The House on Wednesday voted 223-207 to censure Arizona Republican Paul Gosar and remove him from his committee roles for posting an animated video that depicted him killing New York Democrat Alexandria Ocasio-Cortez, an action he has refused to acknowledge as inappropriate.
Two Republicans joined all Democrats to force Gosar off of the Oversight and Reform and Natural Resources panels and take the rare act of censuring him, which is reserved for “more serious violations” and a step below expulsion. One Republican, Ohio’s David Joyce, voted present.
The only two Republicans who voted to discipline Gosar were the only two GOP members of the select committee to investigate the Jan. 6 Capitol attack: Wyoming’s Liz Cheney, who serves as vice chair, and Illinois’ Adam Kinzinger. Both have become outcasts within their party for criticizing former President Donald Trump’s behavior and rhetoric.
Speaker Nancy Pelosi read the rebuke as Gosar stood in the chamber’s well to receive his public shaming. Gosar stood without a mask looking up at Pelosi as she read the censure resolution. He was flanked in the well by several Republicans, including Reps. Andrew Clyde and Marjorie Taylor Greene of Georgia.
Greene was stripped of her committee assignments earlier this year for several instances of misconduct, including liking a Facebook comment in 2019 that said “a bullet to the head would be quicker” to remove Pelosi from the speakership. The last member censured by the House before Gosar was New York Democrat Charles B. Rangel in 2010 for a string of ethical violations, and prior to that, the most recent cases were in the early 1980s.
It was an unprecedented move to strip Gosar of his committee assignments and censure him in the same action.
Oklahoma Republican Tom Cole, the ranking member of the Rules panel, said the action “tramples on the traditional norms of the House” by having the majority party remove a member of the minority party from their committees. He said House Minority Leader Kevin McCarthy took action by calling Gosar to tell him the video was inappropriate, which led to Gosar deleting the video and issuing a statement.
On the floor Wednesday, McCarthy sought to cast Democrats as the violent ones.
The theme of the California Republican’s speech was “rules for thee but not for me,” in which he made several incongruent comparisons. “Democrats want to change the rules but refuse to apply them to their own caucus,” he said.

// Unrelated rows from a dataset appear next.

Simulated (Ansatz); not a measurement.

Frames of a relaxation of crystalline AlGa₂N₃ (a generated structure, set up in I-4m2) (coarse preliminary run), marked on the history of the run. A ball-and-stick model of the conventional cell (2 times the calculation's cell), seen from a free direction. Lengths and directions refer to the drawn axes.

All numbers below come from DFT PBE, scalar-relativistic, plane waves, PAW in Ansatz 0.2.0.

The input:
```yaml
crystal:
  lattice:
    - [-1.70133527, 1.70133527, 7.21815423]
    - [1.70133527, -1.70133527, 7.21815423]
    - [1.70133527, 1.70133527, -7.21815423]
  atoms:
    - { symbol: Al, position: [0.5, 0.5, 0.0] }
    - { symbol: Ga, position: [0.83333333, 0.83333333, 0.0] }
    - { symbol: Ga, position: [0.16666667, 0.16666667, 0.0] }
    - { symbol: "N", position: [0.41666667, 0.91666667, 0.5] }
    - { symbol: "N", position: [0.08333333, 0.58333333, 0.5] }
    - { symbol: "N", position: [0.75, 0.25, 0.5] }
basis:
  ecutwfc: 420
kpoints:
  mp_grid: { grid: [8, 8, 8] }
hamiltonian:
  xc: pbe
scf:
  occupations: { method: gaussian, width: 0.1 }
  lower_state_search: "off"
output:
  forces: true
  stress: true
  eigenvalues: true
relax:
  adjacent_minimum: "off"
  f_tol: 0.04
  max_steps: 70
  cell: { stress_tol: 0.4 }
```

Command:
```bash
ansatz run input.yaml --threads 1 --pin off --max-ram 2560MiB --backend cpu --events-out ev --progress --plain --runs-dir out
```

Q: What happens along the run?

McCarthy referenced several instances that were not examples of a member calling for violence against another member. He mentioned a time when California Democrat Maxine Waters was not formally reprimanded for comments she made during the trial of former Minneapolis police officer Derek Chauvin in the murder of George Floyd. Democrats defeated a measure to censure her for telling protesters that if Chauvin was acquitted they should “get more confrontational.”
McCarthy also referred to California’s Eric Swalwell being targeted by a suspected Chinese spy and to anti-Semitic rhetoric by Minnesota’s Ilhan Omar, neither of which resulted in them losing their committee assignments.
“Let me be clear: I do not condone violence, and Representative Gosar had echoed that sentiment. The video was deleted. But Democrats won’t listen because they will do anything to distract from the failures of one-party rule in one year destroying a nation,” the minority leader said.
McCarthy said there will be retribution and that “under the Pelosi precedent, all the members that I have mentioned earlier will need the approval of a majority to keep those positions in the future.”
On the floor, Gosar said the video was not “dangerous” or “threatening” but depicted a “policy battle” over “illegal aliens.”
“I do not espouse violence towards anyone. I never have. It was not my purpose to make anyone upset. I voluntarily took the cartoon down not because it was itself a threat but because some thought it was. Out of compassion for those who generally felt offense, I self-censored,” he said.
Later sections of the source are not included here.